Mac Scan

Tonight I finally got around to change from windows to mac for the scanning of documents. I tend to scan important documents and store them in electronic format in a safe place. It took quite some time to find the correct settings to use.

On windows I used the office document manager that you can install as an optional component in office. I store the contents into tiff. The nice thing was that it automatically performed OCR on the documents (even in Dutch) and I could enable an indexer for tif (or tiff) files. This made it possible to search on these files and also copy-paste directly from the documents.

So the first thing I tried on the Mac was to scan documents. OCR does not seem to come out of the box for the Mac. For my HP 4200 printer I downloaded the HP device manager/HP Scan Pro.

Then I scanned some documents, you can select PDF or TIF. The documents that I saved were rather large in size: more than 500kb each for grayscale (8 bit) at 100 resolution. The “TIFF to preview” option in HP Scan Pro with grayscale at 150 resolution and ‘medium’ sharpness is being calculated at 2.6Mb. That was a big contrast with the scans from windows, where 1 page documents were around 40kb each.

Just now I found the trick. When scanning is done and the tiff file is opened in Preview, you can choose “save as” and there you select the compression to use when saving the tiff file. Choosing “LZW” compresses the tiff file from 2.1Mb into a 144kb file. Quite acceptable. This is for 8-bit grayscale at 150 resolution.

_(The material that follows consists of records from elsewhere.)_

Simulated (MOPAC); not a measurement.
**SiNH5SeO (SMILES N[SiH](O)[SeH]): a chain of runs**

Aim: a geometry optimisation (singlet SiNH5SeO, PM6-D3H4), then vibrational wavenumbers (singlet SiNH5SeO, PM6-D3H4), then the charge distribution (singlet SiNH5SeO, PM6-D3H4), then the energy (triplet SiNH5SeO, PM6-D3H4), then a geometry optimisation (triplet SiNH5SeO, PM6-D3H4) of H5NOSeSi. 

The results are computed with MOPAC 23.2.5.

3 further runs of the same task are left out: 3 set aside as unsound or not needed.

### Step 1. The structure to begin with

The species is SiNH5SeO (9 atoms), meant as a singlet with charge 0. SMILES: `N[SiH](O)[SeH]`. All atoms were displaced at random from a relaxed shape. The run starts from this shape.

Actually, for black-on-white text, sharper results you get with 1-bit, 200 resolution. Then save with the PackBits compression. This results in a 61Kb file.

Choosing “OCR to Text” gives me the warning that OCR is not installed. Reading from the HP site, the OCR software is only provided on the original CD that came with the printer. I have to see if I still have that: “readiris”, an OCR solution for the Mac, is supposed to be included. That’s for another day…